By November 18, 2017 Dinner, Gluten Free, Recipe, Vegetarian

Garlic Potato Mash Up

When I was a kid mash potatoes were about all my mom could get me to eat somedays. I imagine she would have killed for a nutrient right version like these.  Virtually undetectable I have managed to hide cauliflower and parsnips in this recipe.  Only very decerning foodie palate will notice the depth of flavors with this addition.  Garlic Potato Mash Up will put the potatoes back on the table again! 

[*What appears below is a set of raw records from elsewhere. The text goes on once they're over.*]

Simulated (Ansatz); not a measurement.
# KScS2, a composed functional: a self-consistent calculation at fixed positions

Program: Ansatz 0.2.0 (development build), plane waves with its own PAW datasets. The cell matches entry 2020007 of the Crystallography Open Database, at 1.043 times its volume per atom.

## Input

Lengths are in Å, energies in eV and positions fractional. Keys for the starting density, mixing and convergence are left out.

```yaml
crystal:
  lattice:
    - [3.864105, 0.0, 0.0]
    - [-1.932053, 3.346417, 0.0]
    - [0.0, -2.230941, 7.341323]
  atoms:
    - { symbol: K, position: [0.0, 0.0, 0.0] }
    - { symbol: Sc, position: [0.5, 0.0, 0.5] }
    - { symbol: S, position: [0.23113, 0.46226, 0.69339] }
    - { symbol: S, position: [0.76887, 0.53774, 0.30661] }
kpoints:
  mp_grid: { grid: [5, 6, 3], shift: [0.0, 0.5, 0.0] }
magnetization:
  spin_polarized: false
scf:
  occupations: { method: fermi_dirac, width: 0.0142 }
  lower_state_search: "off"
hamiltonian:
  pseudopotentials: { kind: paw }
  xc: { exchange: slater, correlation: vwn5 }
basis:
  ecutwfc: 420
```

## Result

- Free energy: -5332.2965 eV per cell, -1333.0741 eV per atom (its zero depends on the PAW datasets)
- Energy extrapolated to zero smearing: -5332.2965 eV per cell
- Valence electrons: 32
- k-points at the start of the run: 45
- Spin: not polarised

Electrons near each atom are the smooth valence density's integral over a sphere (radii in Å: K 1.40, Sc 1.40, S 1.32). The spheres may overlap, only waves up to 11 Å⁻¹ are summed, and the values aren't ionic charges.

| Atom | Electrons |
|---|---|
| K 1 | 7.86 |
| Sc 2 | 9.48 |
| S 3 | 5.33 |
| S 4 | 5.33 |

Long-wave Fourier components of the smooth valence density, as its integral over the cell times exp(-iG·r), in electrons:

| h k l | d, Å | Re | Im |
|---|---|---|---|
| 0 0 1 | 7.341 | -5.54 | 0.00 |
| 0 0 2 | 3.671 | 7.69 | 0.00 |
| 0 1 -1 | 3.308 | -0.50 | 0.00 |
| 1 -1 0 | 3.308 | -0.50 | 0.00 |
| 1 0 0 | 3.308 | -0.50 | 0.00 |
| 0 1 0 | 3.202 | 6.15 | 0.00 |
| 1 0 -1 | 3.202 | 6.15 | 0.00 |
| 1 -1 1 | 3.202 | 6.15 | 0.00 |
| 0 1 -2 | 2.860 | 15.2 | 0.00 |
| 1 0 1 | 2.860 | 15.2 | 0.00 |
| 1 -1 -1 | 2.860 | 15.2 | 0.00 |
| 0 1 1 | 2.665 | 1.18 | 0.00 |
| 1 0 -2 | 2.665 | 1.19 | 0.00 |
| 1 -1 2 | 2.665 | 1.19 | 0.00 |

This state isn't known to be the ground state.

Also added is a healthy dose of garlic, a whole bulb to be exact.  Garlic is great for our heart, boost our immune system and beats back inflammation.  You will also learn how to roast the garlic which gives you, even more, flavor.  The very best part of roasted garlic is that roasting simplifies the and mellows the pungent taste a bit.   You might find you will be roasting and storing garlic more often!  Yum!  

garlic potato


Garlic Potato Mash Up
Prep Time
10 mins
Cook Time
20 mins
Total Time
30 mins

Plain on mashed potatoes just got better.  Better for nutrition and taste!  We added a few fun veggies that will mash potatoes back on the dinner table!  

Course: Side Dish
Cuisine: Vegetarian
Servings: 4
  • 1 medium parsnip, peeled and diced
  • 1 bulb garlic
  • 1 tbsp olive oil
  • 4 cups organic russet potatoes, peeled and diced
  • 1 cup cup organic cauliflower, chopped
  • 1/2 cup grass fed butter, room temperature or melted
  • sea salt and black pepper (I use garlic salt)
  1. Preheat oven to 425°.  Line a baking sheet with parchment paper.  Use a sharp knife to cut off the top 1/2 inch of the bulb of garlic.   Place garlic bulb on the baking sheet with the parsnips.  Drizzle all with olive oil.  Roast for 7-9 minutes.

  2. In a large pan or stock pot add potatoes and cauliflower.  Fill with just enough water to cover them.  Boil for 7-9 minutes until soft.  Drain completely.  Do NOT retain any of the cooking water. 

  3. When garlic is cool enough to touch after cooking, smash entire bulb with the side of your chef's knife.  Peel and set aside. 

  4. Add potatoes, cauliflower, peeled garlic and parsnips to a food processor or blender.  Pulse until well blended. 

  5. Add butter to food processor. Blend well until creamy and smooth.  

  6. Add salt and pepper and pulse a few more times.

  7. Serve hot with parsley garnish.